Russian authorities banned entry to 39 Polish bikers accused of staging an unauthorized rally at a Polish military cemetery in the Tver region.
The Mednoye Memorial Complex is the site of the second-largest massacre of Polish officers and prisoners by Soviet secret police in 1940. Poland and Russia jointly opened the Polish War Cemetery there in 2000.
Over the weekend, pro-Kremlin media reported that dozens of Polish bikers had broken into the memorial complex to hold a “torchlight ceremony” and were subsequently arrested.

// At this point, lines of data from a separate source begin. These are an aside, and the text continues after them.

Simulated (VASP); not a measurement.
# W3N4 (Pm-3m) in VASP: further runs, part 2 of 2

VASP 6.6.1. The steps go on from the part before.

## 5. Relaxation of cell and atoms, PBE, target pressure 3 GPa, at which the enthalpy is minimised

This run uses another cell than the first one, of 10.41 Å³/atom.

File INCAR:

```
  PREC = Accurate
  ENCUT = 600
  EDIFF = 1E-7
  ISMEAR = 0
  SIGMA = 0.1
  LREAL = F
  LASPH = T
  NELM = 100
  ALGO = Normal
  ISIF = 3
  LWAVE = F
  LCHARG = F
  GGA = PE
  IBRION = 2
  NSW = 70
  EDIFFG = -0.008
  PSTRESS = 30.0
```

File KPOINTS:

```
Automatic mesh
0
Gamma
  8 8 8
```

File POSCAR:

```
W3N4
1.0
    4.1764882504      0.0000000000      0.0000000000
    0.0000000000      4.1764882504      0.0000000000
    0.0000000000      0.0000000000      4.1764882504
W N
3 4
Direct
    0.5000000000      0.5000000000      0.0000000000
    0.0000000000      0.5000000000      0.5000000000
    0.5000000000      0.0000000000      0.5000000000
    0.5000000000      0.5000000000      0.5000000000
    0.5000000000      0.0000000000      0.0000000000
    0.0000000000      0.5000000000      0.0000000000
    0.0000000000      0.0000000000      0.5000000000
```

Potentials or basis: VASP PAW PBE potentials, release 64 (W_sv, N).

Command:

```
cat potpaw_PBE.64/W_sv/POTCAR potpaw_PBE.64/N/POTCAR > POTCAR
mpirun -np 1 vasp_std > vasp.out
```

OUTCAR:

Regional police said on Sunday that 39 people were charged with unauthorized entry and given five-year entry bans. The group was said to have entered Russia via Belarus.
An association of Polish motorcyclists, called Stowarzyszenie Kocham Polskę, said it had organized a prayer and mass at the cemetery last Wednesday but did not mention any arrests. It shared photos of bikers holding torches at the memorial complex.
The group said its members had visited other execution sites of Polish prisoners in Russia and Belarus in recent days.
Stowarzyszenie Kocham Polskę did not immediately respond when reached for comment.
Soviet secret police killed some 22,000 Polish officers in 1940 in the Katyn forest, in modern-day Ukraine’s Kharkiv, and in Mednoye. For decades, the Soviet Union blamed the massacre on Nazi Germany.
In May, Poland’s Foreign Ministry protested the removal of military symbols from the Polish War Cemetery in Mednoye. The cemetery confirmed on its website that it had removed the military symbols following “violations of federal law.”